Bits & Bytes: Happy Birthday, Thomas Pynchon!

American novelist Thomas Pynchon turned 72 yesterday. Pynchon’s novels include V., The Crying of Lot 49, Gravity’s Rainbow, Vineland, Mason & Dixon, and Against the Day.


My introduction, and lifelong obsession with Pynchon’s work, came in the Summer of 1973. I was a student working a summer job at a small Los Angeles community newspaper. I wrote a few articles, including interviews with injured Vietnam War vets and entertainer George Jessel. But mostly I spent each day selling, or trying to sell, ads by phone.

Based on several reviews, which heralded the book as a masterpiece, I purchased a paperback copy of the recently published Gravity’s Rainbow. Every day I ordered the same lunch at the Astro Burger on Santa Monica Blvd., ate it at a nearby park, and read Pynchon’s novel.

I was hooked from the very first page, but couldn’t make much sense of the plot or characters. It was a new world, beyond the ordinary, beyond the newspaper office, cold calls to indifferent leads, school, family, friends. It was a mad genius guided tour to a world that contained everything – history, physics, math, movies, music, drugs, literature – low comedy and high intelligence. It was a Technicolor nightmare, inviting and foreboding. Well, you get the picture.

It took me pretty much that whole summer to finish the book, taking on the dense prose in small chunks, and spending the rest of the day and night thinking about what I had read, and anticipating the next day’s passage. There was nothing I had ever experienced like Gravity’s Rainbow. And, 36 years later, I can still say the same thing.
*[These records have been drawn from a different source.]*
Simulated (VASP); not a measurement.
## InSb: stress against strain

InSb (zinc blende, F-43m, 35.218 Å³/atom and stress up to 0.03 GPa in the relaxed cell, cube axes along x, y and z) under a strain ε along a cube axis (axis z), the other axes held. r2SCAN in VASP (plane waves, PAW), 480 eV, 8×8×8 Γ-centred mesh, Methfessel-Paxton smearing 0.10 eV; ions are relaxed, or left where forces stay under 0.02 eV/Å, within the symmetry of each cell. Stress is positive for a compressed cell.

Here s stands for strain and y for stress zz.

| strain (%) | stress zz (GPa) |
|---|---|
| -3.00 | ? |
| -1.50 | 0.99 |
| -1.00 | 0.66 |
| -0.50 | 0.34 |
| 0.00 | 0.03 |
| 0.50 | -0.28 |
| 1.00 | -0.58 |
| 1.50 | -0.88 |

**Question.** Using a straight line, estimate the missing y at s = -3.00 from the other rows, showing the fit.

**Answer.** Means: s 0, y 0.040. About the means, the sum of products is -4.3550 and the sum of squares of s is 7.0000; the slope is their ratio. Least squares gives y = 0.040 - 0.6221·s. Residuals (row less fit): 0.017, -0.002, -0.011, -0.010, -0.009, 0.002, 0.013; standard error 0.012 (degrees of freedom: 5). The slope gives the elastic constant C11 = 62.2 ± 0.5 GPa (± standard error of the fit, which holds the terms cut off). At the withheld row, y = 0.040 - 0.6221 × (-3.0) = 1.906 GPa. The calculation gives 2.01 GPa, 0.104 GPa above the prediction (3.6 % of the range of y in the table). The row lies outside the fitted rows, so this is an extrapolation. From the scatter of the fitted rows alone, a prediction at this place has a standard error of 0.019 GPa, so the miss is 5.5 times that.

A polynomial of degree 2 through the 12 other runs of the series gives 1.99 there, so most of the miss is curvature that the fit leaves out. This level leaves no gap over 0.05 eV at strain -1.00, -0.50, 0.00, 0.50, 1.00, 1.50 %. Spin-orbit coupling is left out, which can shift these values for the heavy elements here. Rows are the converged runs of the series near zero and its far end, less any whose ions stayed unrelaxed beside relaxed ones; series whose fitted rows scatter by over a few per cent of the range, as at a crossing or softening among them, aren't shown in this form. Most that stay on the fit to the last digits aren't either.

The Bits & Bytes guidelines call for including an excerpt with at least some technical content. Pynchon was an engineering student at Cornell, a technical writer at Boeing, and is a true polymath. Finding technical content in a Pynchon novel is no more difficult than finding water in a Jacques Cousteau documentary.

The challenge is what to pick. Since I’m currently reading (actually listening to) Pynchon’s latest novel, Against the Day, let’s go with that.


This section from pp. 796-97 of the paperback edition describes the aftermath of the mysterious Tunguska Event of 1908. It’s very much pure Pynchon in the mixing of actual history and science with the speculative and spiritual (hint: Nicola Tesla and his Death Ray might have had something to do with it):

Whatever had happened out there provided its own annunciation, beginning upriver from Vanavara and booming westward at six hundred miles per hour, all through that darkless night, one seismograph station to the next, across Europe to the Atlantic, via posts, pendulums, universal joints, slender glass threads writing on smoked paper rolls driven clockwork-slow beneath, via needles of light on coatings of bromide of silver, there was the evidence… in distant cities to the west, “sensitive flames,” some of them human, dipped, curtseyed, feebly quivered at all-but-erotic edges of extinction. Questions arose as to the timing, the “simultaneousness” of it. New converts to Special Relativity took a fascinated look. Given the inertia of writing-points and mirrors, the transit times at focusing lenses, the small variations in the speed at which the bromide paper might have been driven, the error of the seismograph recordings more than embraced the “instant” in which a hitherto-unimagined quantity of energy had entered the equations of history.

“Power being equal to the area under the curve,” as it seemed to Professor Heino Vanderjuice, “the shorter the ‘instant,’ the greater the amplitude—it begins to look like a singularity.”

Others were less restrained. Was it Tchernobyl, the star of Revelation? An unprecedented harrowing of the steppe by cavalry in untold millions, flooding westward in a simultaneous advance? German artillery of a secret design more powerful by orders of magnitude than any military intelligence office had ever suspected? Or something which had not quite happened yet, so overflowing the tidy frames of reference available to Europe that it had only seemed to occur in the present, though really originating in the future? Was it, to be blunt, the general war which Europe this summer and autumn would stand at the threshold of, collapsed into a single event?

Comments (4)

  1. jmurphy says:

    would have turned 72, you mean.

  2. MSDN Archive says:

    Thomas Pynchon is still very much alive (like MSDN and TechNet magazines). At least as far as we know. He keeps to himself.

  3. jmurphy says:

    Right. I was thinking of Thomas M. Disch, for some reason.